As it turns out, her heavily autistic-coded son behaves that way because he’s psychically sensitive and overwhelmed by his mother’s inner torment. A helpful pony-tailed man then teaches him how to filter out other people’s thoughts and build his own walls so that he can live and behave “like everyone else.” It’s like an Autism Speaks wet dream.

Kenji talking to his tenant. subtitle: I ain't running a ay bar here, so enough with the wet t-shirts.

The rest of the episode is the kind of twist-centric pulp that would’ve been popular when the manga this show is based on was running (circa 2002): Kenji, a bar owner who runs odd jobs for a shady guy and doesn’t ask too many questions, accidentally digs up more than he wanted to know and winds up being targeted by the titular “Crushers.” But wouldn’t you know it, the guys who are after him are actually the handsome young men who’ve been renting his room. Credits.

While it’s cool to see a story centered around a Black main character, it’s pretty rapidly undermined both by the fact that he’s a one-off victim and the fact that he’s relentlessly homophobic to his two tenants. Said homophobia, which they later use to torment him during the hallucinatory section later, almost guarantees to me that these (probably recurring) characters aren’t actually lovers… and that even if they were, that fact exists primarily for shock value used by the villains.

One young man opening another's shirt. subtitle: You two are the weird ones here! What the hell're you doing?

And just to add a final bit of icing on the cake, the mind-warping scenes aren’t even particularly impressive, playing like a watered-down Kon Satoshi flick and relying heavily on musical stings for impact.

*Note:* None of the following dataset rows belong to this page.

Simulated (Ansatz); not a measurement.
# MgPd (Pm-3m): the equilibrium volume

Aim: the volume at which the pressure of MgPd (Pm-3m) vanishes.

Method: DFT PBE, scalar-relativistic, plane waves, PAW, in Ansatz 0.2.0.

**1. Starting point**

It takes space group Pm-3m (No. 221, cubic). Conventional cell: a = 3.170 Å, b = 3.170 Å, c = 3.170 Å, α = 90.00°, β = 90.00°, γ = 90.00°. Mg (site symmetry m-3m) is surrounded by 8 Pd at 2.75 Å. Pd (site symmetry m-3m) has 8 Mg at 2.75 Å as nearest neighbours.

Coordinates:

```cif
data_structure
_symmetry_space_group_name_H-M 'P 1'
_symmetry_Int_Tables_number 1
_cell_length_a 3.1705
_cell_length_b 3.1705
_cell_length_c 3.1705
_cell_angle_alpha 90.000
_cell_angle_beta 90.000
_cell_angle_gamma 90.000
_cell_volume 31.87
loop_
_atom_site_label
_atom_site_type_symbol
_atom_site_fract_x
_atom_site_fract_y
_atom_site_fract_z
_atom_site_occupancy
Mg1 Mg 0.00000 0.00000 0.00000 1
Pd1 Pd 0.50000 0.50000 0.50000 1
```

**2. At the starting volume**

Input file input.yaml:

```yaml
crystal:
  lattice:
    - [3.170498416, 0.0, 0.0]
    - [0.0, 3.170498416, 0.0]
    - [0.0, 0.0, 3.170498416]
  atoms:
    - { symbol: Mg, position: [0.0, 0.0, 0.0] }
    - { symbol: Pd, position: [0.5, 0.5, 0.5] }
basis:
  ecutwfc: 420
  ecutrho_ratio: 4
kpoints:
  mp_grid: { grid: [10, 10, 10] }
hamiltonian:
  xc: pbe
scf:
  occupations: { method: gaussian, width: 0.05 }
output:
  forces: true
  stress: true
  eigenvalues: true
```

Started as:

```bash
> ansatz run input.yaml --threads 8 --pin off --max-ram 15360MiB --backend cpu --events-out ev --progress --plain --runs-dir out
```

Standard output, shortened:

Pet is yet another series that feels like its time has passed by; an adaptation that doubtless would’ve done big business if it had come out even a decade ago but is now hopelessly outclassed by more stylish and more thoughtful fare. Part of me wants to watch another episode in the same way cars slow down to look at accidents, but otherwise it joins Babylon in the “probably for the best it’s in Prime prison” pile.